- 1 Community Bonding Period
- 2 Background Research
- 3 Development Status
- 4 Development Phase
Community Bonding Period
I made two patches for OpenCL (OCL) shot code. One patch refactors the existing SPH (Sphere) shot code, and the another patch implements EHY (Elliptical Hyperboloid) shot code.

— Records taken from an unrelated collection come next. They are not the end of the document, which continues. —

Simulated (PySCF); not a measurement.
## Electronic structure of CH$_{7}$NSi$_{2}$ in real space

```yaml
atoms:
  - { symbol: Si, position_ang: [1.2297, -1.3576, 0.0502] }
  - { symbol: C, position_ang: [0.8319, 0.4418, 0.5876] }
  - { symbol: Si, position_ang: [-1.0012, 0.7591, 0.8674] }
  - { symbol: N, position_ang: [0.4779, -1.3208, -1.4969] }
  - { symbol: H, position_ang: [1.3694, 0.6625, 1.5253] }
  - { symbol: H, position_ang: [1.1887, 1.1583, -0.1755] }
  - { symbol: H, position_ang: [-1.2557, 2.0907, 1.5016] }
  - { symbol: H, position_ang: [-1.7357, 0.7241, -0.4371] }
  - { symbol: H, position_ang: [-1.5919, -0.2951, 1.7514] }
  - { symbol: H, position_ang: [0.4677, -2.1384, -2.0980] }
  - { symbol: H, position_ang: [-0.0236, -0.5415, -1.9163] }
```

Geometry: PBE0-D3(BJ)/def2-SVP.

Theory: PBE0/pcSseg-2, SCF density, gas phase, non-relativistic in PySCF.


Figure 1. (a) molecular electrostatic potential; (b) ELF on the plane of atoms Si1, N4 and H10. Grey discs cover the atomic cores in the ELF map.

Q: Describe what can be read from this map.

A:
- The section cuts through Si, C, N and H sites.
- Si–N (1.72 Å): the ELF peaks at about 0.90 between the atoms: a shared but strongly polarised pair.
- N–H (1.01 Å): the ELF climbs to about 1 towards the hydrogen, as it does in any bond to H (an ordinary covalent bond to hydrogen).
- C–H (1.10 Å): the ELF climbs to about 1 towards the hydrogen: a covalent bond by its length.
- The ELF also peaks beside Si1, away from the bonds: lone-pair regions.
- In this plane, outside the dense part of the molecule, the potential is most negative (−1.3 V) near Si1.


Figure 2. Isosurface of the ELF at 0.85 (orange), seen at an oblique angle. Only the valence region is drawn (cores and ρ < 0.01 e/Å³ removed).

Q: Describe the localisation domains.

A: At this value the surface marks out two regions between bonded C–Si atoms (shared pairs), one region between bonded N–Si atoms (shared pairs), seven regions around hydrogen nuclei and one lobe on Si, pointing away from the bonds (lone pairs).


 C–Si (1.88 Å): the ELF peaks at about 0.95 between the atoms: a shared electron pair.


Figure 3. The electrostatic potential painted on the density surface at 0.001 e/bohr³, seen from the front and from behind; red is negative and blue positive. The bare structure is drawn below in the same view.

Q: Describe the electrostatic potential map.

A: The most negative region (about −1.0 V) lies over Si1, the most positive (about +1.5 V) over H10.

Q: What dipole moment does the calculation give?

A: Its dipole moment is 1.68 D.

|M0.1||fix OCL SPH shot routine compilation errors.||#341||TRUNK|
|M0.2||EHY shot routine in OCL.||#346||TRUNK|
|M1||ELL and ARB8 shot routines in OCL.||#370||TRUNK|
|M2||refactor dispatcher, shoot, optical renderer to process many rays in parallel in C when rendering an image or block.||BRANCH|
|M3||grid spatial partitioning in OCL.||#379||DONE|
|M4||GPU side database storage of OCL implemented primitives SPH. EHY, ELL, ARB8.||#392||IN PROGRESS|
|M5||port compute intensive or critical parts of the dispatcher, boolean evaluation, optical renderer to OCL.||?|
|M6||TOR and TGC shot routines in OCL.||#393||TRUNK|
|M7||BOT shot routine in OCL.||CANCELLED|
The ARB8, EHY, ELL, SPH, TOR, TGC, shot routines are in SVN trunk.
Week 1 : 25-31 May
- Created some example .g files in mged for the primitives to be implemented this week. The Quick Reference Card proved to be quite useful.
- Do the matrix ops for EHY (Elliptical Hyperboloid) in the OCL side.
- Made patch for ELL (Generalized Ellipsoid) and ARB8 (Arbitrary Polyhedron) OCL shots.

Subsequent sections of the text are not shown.